Scene of the Crime

September 24, 2008

In 1962, James Meredith became the first black student admitted to The University of Mississippi. In a state already prone to racial unrest, Meredith’s admission did not sit well with the white community. Riots erupted that left two dead, and Mississippi once again became the poster state for racial intolerance.

Ole Miss will have come a long way when it hosts the first presidential debate of the year this Friday. That a black candidate can debate a white candidate on the Oxford campus is a sign of just how much things have changed in this country over the last 50 years.

Still, the state of Mississippi is a long way from becoming a bastion of racial unity. Confederate flags are still flown proudly at football games, and songs about Old Dixie are still sung with nostalgia at social events. Symbols of states’ rights for some, these relics of American history represent the perpetuation of racial oppression and injustice for others.

It is a sad fact that racial intolerance continues to exist in the United States. Barack Obama will take the stage this Friday as the first black presidential candidate who stands a chance in the general election, but some people in the crowd and at home will still judge his worth based on the color of his skin.

Obama’s impending appearance at Ole Miss is a sign that progress is being made in this country. But it also a reminder of how much things have stayed the same. Almost 50 years since the height of the Civil Rights movement, we are all still painfully aware of how little we understand each other, and of how difficult it remains to bridge the racial divide.

No one will be pretending on Friday that the appearance of a black man on the stage at Ole Miss means the end of racial intolerance in the United States. It is not the practice of this country to pretend that racism and even racial disharmony do not exist. Instead, Americans take every available opportunity to engage in open conversation about race, and about why we continue to feel the underlying discord that we do.

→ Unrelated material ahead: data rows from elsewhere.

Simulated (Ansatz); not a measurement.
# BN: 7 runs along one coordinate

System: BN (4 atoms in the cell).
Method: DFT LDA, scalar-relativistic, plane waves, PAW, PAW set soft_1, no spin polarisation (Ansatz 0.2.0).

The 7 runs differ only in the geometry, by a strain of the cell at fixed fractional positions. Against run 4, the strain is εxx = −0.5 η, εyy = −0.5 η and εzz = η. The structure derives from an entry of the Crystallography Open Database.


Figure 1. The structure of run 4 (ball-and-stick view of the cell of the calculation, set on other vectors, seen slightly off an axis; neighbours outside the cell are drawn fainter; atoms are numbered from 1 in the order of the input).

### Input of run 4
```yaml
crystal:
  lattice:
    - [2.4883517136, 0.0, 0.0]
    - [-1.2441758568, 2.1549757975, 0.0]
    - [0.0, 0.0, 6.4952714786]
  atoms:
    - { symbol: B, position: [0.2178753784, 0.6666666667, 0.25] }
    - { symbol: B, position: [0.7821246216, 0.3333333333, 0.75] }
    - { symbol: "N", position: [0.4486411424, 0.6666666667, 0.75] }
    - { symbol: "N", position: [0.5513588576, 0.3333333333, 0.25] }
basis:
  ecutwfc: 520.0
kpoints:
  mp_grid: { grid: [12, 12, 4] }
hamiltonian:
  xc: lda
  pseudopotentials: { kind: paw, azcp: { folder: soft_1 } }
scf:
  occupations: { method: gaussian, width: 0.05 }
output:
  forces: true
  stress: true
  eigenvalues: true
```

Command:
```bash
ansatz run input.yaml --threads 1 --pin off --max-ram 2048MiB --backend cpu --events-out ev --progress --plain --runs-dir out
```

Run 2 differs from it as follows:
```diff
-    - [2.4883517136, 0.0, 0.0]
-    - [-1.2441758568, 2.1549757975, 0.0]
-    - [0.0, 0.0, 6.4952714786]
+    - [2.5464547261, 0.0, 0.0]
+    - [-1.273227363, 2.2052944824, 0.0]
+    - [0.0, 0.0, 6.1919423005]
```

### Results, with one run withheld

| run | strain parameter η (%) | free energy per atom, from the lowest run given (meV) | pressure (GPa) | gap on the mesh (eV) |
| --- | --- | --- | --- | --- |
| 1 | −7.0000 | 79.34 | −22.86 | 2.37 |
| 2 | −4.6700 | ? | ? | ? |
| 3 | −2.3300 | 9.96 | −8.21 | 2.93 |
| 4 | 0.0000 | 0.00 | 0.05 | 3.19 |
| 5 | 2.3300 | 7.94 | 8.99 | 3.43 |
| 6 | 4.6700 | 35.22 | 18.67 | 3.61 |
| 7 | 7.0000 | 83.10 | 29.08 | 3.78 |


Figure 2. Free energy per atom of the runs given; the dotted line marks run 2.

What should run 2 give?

Friday’s debate is that kind of opportunity. It will be difficult to reconcile the viable presidential candidacy of a black man with the violent history of the venue at which he is speaking, and with the perpetuation of overt and unacknowledged racism at that venue today. Such a paradox will give us the chance to talk about race in the United States, to listen to a diverse set of opinions and hope that something we hear will help us understand why things are the way they are. The experience can be a valuable one: it can teach us that no matter how different our points of view, everything we say and hear can help us clarify and ultimately combat continued racial intolerance in America.